Letter from British Embassy in Washington to Foreign Office, July 29th 1963 (FO 371/168485)
CONFIDENTIAL & GUARD
July 29, 1963
Thank you for your letter of July 26 about the Chief of Defence Staff’s enquiry on Civil Rights and internal security here.
2. We are in fact nearing completion of a Despatch on this subject, but on looking at the Draft I find that was one aspect which, as you thought, we had not covered. The reason was that our analysts had led us to the conclusion that there was no significant threat to internal security at the present time – certainly not of such a degree as to affect United States defence commitments overseas.

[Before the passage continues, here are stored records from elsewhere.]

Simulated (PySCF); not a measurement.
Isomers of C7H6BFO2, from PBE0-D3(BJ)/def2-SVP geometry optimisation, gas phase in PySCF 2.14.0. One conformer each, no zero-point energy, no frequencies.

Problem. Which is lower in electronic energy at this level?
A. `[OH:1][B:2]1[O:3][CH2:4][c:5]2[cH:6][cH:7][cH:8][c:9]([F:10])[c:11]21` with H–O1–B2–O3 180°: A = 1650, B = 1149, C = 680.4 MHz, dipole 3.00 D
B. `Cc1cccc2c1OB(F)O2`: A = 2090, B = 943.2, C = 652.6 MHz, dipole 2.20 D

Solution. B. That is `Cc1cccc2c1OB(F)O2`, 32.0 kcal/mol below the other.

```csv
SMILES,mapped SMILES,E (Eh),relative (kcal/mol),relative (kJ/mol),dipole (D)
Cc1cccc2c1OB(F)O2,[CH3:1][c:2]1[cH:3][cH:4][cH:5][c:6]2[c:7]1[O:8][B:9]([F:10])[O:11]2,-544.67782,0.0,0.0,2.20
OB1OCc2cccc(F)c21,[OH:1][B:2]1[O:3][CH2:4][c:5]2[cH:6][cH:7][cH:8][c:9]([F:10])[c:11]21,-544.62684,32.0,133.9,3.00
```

3. It is of course true that a number of Southern segregationist politicians have tried to make people’s flesh creep by painting lurid pictures of the disorders which would follow if the present spate of Negro demonstrations were to be supplemented by the new civil rights legislation at present before Congress. The raging Governor Wallace of Alabama, for example, specifically told a Senate Committee that the American troops in Vietnam, Berlin and elsewhere would be needed to enforce any law prohibiting segregation of public accommodations. However, the Southerners said much the same at the time of the Supreme Court’s school desegregation ruling in 1954, and the only Federal action that has been called for has been the use of Federal marshals on one or two occasions, and the Federalisation of units of the National Guard in 1957 at Little Rock and 1962 at Oxford, Mississippi. Even assuming that the demonstrations continue to grow in number, size and distribution over the country, and assuming furthermore that in some cases they produce violence, the National Guard, which is over 400,000 strong, should be more than enough to provide any necessary support for the local law enforcement agencies. Furthermore it would be a political admission of defeat of the first order for any United States Administration to withdraw forces from overseas for purposes of maintaining order here.
4. One of the main points which we shall be making in our despatch is that unlike colonial independence movements the Negroes here still want “in”. Although militant direct action is now their preferred method for putting pressure on the whites to relieve their injustices, the present evidence is that integration leaders, rather than the somewhat crazy “separatist” Black Muslims and the like, retain the loyalty of the vast majority of Negroes. This has a bearing on the character of the protests. I would judge that even in a worse situation than now seems likely, for example with effective legislation blocked by a filibuster and no early relief in sight for Negro poverty and unemployment, the security threat from the more vigorous protests that would ensue would be considerably less than, say, in 1919, when there were twenty-five major race riots in cities outside the South in six months and when the hope of redress represented by a sympathetic President and Supreme Court did not exist.
5. The short answer to your question, therefore, is that I do not believe that the racial situation, disquieting though it is, calls for serious consideration of the possibility of troop withdrawals from NATO or elsewhere. But we shall of course continue to watch the situation and make considered reports from time to time.